I haven't always coped that well with being a mum for some very good reasons. I am a lot better now (my mental help and dealing with things that happened) but I was still very nervous about this summer holiday as I really wanted it to go well without me losing my temper too much and shouting all the time. When I am not coping I just want to shut myself away in a cupboard or something.
I am a SAHM anyway but my oldest is at school so the holidays are more pressure and more intense, more demands on me etc. In fact my oldest demands abut twice what my youngest does. Probably due to how things used to be when I was not well.
So at the start of the summer I told my DH that to get through the summer I was going to try to take little breaks as I have found that helps. Although saying that I usually get them vary rarely as we have no help and can't afford babysitters.
So by breaks I mean popping shopping on my own or going for a run (45 mins) when my DH gets in from work or something. The first week was fine as I went running 3 times but then I sprained my ankle! It's getting better but I can't run on it. Those first couple of weeks were lovely as I had energy for my babies and we had a lovely time.

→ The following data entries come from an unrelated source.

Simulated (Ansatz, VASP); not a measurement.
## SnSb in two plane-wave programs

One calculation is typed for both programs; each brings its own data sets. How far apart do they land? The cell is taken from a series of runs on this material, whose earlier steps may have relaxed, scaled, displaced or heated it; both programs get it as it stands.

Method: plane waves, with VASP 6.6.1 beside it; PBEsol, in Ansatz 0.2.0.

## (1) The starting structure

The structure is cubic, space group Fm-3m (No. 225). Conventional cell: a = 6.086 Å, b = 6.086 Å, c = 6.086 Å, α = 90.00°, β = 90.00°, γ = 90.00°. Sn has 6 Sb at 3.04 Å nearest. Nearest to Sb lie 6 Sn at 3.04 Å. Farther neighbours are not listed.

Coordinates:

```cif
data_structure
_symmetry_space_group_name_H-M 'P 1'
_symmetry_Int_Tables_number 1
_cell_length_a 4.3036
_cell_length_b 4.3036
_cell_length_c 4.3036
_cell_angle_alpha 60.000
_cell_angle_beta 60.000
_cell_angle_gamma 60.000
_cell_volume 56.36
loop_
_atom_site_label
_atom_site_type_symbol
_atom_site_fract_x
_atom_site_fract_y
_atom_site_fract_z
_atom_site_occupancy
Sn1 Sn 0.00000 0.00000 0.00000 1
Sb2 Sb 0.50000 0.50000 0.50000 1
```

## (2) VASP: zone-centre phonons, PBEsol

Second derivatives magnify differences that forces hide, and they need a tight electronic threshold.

Since then I haven't had a single break. My DH had some time off work and during that time took the kids out for 2 hours by himself and the rest of the time we spent together.
Now he's back at work. From about the end of last week I started to feel a bit loopy again and that means I need space. I told him this. He decided though to work overtime ever night this week which means I have to carry on as though he's not here. He does often load the dishwasher or something but really I need him to take the dcs off my hands. From Sunday I have been feeling like I am going to explode! He knows this.
I can't really complain about the overtime as he's earning money for the family but then tonight he has his friends coming round! They come around once a week to play poker which I am usually fine about but why didn't it even occur to him that this wasn't a good week for me?! Surely it's not rocket science!
So I am on my own again tonight but will have other people in the house so can't even relax when the dcs finally go to sleep. Then tomorrow I have family round which it unnavoidable but is always stressful for me.
I so want to be a good mum. I have worked out what I need to do to achieve that (little breaks, longer would be nice but not likely) and I can't do it.
Sorry it's so long. Need to offload.